To gain control over inflation, the ECB should raise interest rates three times this year before hitting 1.5 percent or higher in 2023 if the price surge persists, Holzmann told POLITICO at his Vienna office.
“As inflation has been higher than we had expected a couple of months ago, I think three hikes this year will be possible,” said Holzmann, who also heads Austria’s central bank. That increase “would allow us to move into 2023 with an already positive deposit rate.”
The ECB’s deposit rate currently stands at minus 0.5 percent, which means three 25-basis-point hikes would take it to 0.25 percent.
But that tightening may well not be enough, in his eyes. He expects that further hikes towards the so-called natural rate — an estimate of where monetary policy neither boosts nor constrains growth — will follow. He sees this rate around 1.5 percent.

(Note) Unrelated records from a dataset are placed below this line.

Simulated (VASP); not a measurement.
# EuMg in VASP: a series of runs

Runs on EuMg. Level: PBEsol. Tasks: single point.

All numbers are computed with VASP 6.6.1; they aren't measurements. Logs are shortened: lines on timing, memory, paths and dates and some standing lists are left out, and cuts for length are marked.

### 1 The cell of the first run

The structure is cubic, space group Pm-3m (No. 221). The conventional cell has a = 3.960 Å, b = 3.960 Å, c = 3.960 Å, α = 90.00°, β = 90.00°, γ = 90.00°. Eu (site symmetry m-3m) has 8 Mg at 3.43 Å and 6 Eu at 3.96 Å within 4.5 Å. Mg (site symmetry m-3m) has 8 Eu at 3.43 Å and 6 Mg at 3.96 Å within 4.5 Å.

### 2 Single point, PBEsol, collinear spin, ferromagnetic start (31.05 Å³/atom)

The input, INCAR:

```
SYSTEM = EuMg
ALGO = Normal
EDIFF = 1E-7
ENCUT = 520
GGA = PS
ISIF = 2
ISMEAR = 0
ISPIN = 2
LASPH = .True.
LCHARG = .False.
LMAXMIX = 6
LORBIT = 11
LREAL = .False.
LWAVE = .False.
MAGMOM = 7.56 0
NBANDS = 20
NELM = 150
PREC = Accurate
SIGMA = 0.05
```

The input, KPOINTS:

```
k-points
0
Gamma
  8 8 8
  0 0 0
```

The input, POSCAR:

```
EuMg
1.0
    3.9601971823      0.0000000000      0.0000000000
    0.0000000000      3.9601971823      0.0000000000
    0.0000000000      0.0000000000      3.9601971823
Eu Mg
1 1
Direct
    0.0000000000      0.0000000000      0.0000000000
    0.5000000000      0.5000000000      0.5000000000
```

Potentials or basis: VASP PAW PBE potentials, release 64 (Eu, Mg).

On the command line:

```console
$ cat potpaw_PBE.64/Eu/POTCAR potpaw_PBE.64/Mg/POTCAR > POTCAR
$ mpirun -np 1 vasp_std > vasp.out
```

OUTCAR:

“We can use the information we have by the end of the year to determine with what speed we have to move from there and beyond,” Holzmann said. “If the inflation rate moves towards 3 or below 3 percent, this would allow a smoother increase. If it remains at 5 percent, then … we may need to move faster beyond the 1.5 percent equilibrium interest rate next year.”
Summer agenda
While ECB President Christine Lagarde in December still deemed interest rate hikes in 2022 “very unlikely,” repeated upside surprises in prices have prompted several policymakers, including Lagarde, to advocate for a lift-off this summer. In April, eurozone inflation surged to a record high of 7.5 percent, more than three times the ECB’s 2 percent target.
These readings mean “it’s very important to start with the hiking as soon as possible,” said Holzmann, a policy hawk. But he also conceded that a majority of policymakers wouldn’t sign off on a rate hike in June. Instead, he said, they may opt in June to essentially pre-commit to the first ECB interest rate hike in over a decade for July.
“In June, we’ll have the latest data and forecasts available,” he said. “That’s the moment when we can reflect on what the outlook is for the next three years or so. This should allow us to make a decision in June for July.”
Mind the dots
In addition to hiking rates, Holzmann wants the Governing Council to use those meetings to discuss the future of the central bank’s forward guidance. Its current guidance, which is complex and gives three conditions for rate hikes, will have outlived itself.
The challenge is the unusual nature of today’s economic environment, with inflation racing ahead of target and the outlook shrouded in uncertainty due to the Ukraine war and Chinese lockdowns. Policymakers may be well advised to stay clear of specific guidance and instead take a page from the U.S. Federal Reserve’s “dot plot.”
This quarterly chart, which summarizes the outlook for the main interest rate, maps out dots to represent the views of Fed policymakers on the rate’s target range.
It would “make a lot of sense” if the ECB followed suit, Holzmann argued.
“I was always in favor of using the [natural] interest rate,” he said. “It’s flexible, but it gives the financial market a good orientation [and] still allows us to deviate from it as new information comes to the table without putting all decisions into question.”
Don’t panic
The ECB has been drawing flak from both sides — with some saying it’s not moving quickly enough against inflation and others warning that tightening will push the eurozone back into recession.
But Holzmann sees the central bank as charting the right path to steer the eurozone between these two risks. He also remains optimistic that the war won’t derail the region’s recovery, even though it’ll hurt growth.
“Looking at the economic development, I don’t see a recession now,” he said. “Definitely the war in Ukraine has weakened the outlook … will not get the great upswing we had foreseen from the first quarter onwards. But that’s not a recession yet.”
Still, with high inflation and low rates, “given where interest rates are in real terms, we’re not stepping on the brake, but we are merely taking some pressure off the gas pedal,” he explained.
At the same time, he saw no reason for the ECB to follow the Fed’s lead and embark on bolder hikes of 50 basis points.
“The U.S. has currently a higher inflation rate than the euro area. But perhaps more importantly, in the U.S. core inflation is much higher than in Europe, and there’s more pressure in the labor market than in Europe,” he said. “In the U.S., there was a great need to act.”
Controlling spreads
Sporting euro-themed cufflinks, Holzmann suggested that the ECB may also keep markets guessing on the details of a potential policy tool to limit government bond spreads.
These spreads — which represent the premium that other eurozone governments must pay beyond the risk-free German 10-year bond — have recently surged on rising yields in the eurozone’s most heavily indebted countries.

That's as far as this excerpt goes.